Could employment be sliced by nations or markets and then spread over multiple ticks (assuming this isn't already done to spread out the weight of the task)?
The issue would be syncing it up with the economy update, and since that needs* to happen on the same tick everywhere in the world in order to get trade to work properly, it's tricky.

* "needs" is questionable here - it's more a matter of it being safer to do it at the same time, to pre-empt bugs and side effects. We could absolutely look into spreading out employment updates on a different schedule and account for any side effects that may arise from it, but it's a task of unknown complexity at the moment.


MathyM said:


I’ll once again ask you to repost these as new threads so they properly appear on the news feed at the top of the forum. Changing visibility/moving to a different forum section makes it too easy to miss the updates for Vic 3 in particular.
We're aware and looking into it! There's some workflow kinks we have to sort out first.


Nikolai said:


I can confirm the public beta has seen some changes to the better. As I have mentioned before, I have a good PC so I didn't get affected as bad as many. But the effect still were there. In my current Belgium game (up to 1920s now) the performance is only slightly down, and the problem is not tick speed. At all. Sometimes the UI is slow for some reason, but that is not consistent. :)
There can still be individual UI panels or such that needs to be tweaked and we do this as we go along but generally tickspeed is favoured :)


Chief of Staff said:


You know, this is funny, because, four months ago, I suggested adding statistics showing global population (along with global GDP) for Victoria 3. It would probably not be helpful, though, because such statistics does not tell you how many pops as a number of distinct groups/units. Still, it would be pretty cool to see the graph accompanying the number for global population to see whether it doubles, triples, or even quadruples. :p

Now that I think about it, I somehow attained a population of like 100 million or even more for Great Britain in a pre-1.1 game (played through to the end by 1936) even though, in real life, it only has 60 (almost 70) million today. :oops: Just to be clear, I came up with that number for the isles, excluding all other states outside the metropolis so to avoid these states skewing the number.

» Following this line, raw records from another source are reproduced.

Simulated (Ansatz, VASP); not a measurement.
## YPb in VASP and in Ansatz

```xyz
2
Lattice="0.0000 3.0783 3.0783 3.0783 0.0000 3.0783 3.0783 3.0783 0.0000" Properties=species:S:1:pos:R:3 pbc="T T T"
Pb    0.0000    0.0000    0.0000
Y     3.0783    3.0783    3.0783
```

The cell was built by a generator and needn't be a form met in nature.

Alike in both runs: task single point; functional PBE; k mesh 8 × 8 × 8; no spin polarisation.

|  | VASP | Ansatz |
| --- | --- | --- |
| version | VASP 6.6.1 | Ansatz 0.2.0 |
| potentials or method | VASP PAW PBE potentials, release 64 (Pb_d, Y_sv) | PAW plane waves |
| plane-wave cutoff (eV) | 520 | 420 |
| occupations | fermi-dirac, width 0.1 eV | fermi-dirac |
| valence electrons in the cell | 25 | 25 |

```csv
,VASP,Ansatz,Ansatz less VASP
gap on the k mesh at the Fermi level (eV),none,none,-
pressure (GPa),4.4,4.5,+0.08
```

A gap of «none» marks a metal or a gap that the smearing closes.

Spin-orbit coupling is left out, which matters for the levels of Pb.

EDIT: By the way, population given for Great Britain in 1931-1951 (within which the end-game year is in) is over 46 million, but I should also note that the comparison is somewhat complicated because all the states in what is now the Republic of Ireland is still part of Great Britain in my game (mainly because I am too soft to actively oppress them. ;)).

Click to expand...
We do log this for all our automated tests. But since it's after office hours in Sweden I'm not logged in to my work machine and so I can't produce a graph of it right this moment. I'll see if I can dig one out tomorrow :)


Aloraand said:


Two questions,

1. Could have an option to turn off some visual parts of the game, like the queue, that hinder performance?
2. What are some parts of the game that had to be turned down due to the physical restraints on performance? For instance, connected subtrees of the market disconnected from the main node seem too be doable in O(f(n) a(n)), where n is the inverse ackerman function (using the Union find datastructure) and f(n) is the cost function of the market calculation. To my theory oriented brain, this seems feasible, but I suspect there will be practical implications.
1. If there are UI elements severely lowering framerate (like construction queue or specific lenses) we need to simply fix them.
2. Anything pathfinding is dodgy, an old iteration of Markets had each state trace market/infrastructure connections back to its market capital. Was dropped primarily for other reasons but would've been iffy for performance too.


Fawr said:


This was a good read.

I'm seeing some good performance numbers in that last graph. However that graph need the end suggests performance is still slowing down considerably during the game. Visually it looks like 1870s performance in 1.2 is like 1855 performance in 1.1

To me that suggests now is not the time to add extra goods, extra countries, extra cultures, extra religions, or go easy on pop merging. Is that your view too? Do you do any metrics on what performance impact would come with design changes like that before they are done? Or is performance a more reactive role?


I'm interested in this too, but for the map graphics (eg urban centers visually growing). For me having an option to turn this off would be a quick performance win as I don't care about that kind of thing. I've seen mods which turn the actual drawing parts off, but I assume they can't change the way the calculations needed beforehand are done.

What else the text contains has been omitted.